Event summary combining transcript, slides, and related documents.

Logotype for Great Elm Group Inc

Proxy Filing summary

1 Dec, 2025

Executive summary

  • Annual Meeting scheduled for December 5, 2025, to be held virtually, allowing electronic voting and participation.

  • Proxy materials distributed primarily via Internet to conserve resources and reduce costs.

  • Stockholders as of October 10, 2025, are eligible to vote on key proposals and director elections.

Voting matters and shareholder proposals

  • Election of eight directors to serve until the next annual meeting or until successors are elected.

  • Ratification of Deloitte & Touche LLP as independent auditor for fiscal year ending June 30, 2026.

  • Advisory vote on executive compensation (say-on-pay).

  • Approval of the 2025 Long-Term Incentive Compensation Plan to replace the expiring 2016 plan.

  • Board recommends voting FOR all proposals and nominees.

Board of directors and corporate governance

  • Board consists of eight members, with one director retiring and a new nominee proposed.

  • Majority of directors are independent as per Nasdaq standards; only the CEO is not independent.

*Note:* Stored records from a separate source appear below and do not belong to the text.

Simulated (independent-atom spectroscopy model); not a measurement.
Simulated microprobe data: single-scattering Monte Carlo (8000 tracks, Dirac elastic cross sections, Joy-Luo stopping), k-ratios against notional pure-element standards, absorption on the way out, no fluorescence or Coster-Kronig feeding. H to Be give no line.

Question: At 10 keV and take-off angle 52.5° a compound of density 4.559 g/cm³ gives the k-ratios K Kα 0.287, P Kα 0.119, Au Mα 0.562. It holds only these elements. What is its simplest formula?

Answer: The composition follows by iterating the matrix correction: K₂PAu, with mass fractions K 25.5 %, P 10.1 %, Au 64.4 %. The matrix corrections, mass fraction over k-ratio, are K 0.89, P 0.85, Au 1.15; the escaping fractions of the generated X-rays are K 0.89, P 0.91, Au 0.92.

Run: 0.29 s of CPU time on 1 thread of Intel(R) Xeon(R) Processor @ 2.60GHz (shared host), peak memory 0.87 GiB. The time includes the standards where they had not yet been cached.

  • Board committees include Audit, Compensation, and Nominating & Corporate Governance, each with defined charters and independent membership.

  • Board leadership structure combines Chairman and CEO roles, with a Vice Chairman and no lead independent director.

  • Director share ownership guidelines require non-employee directors to own stock equal to five times the annual cash retainer.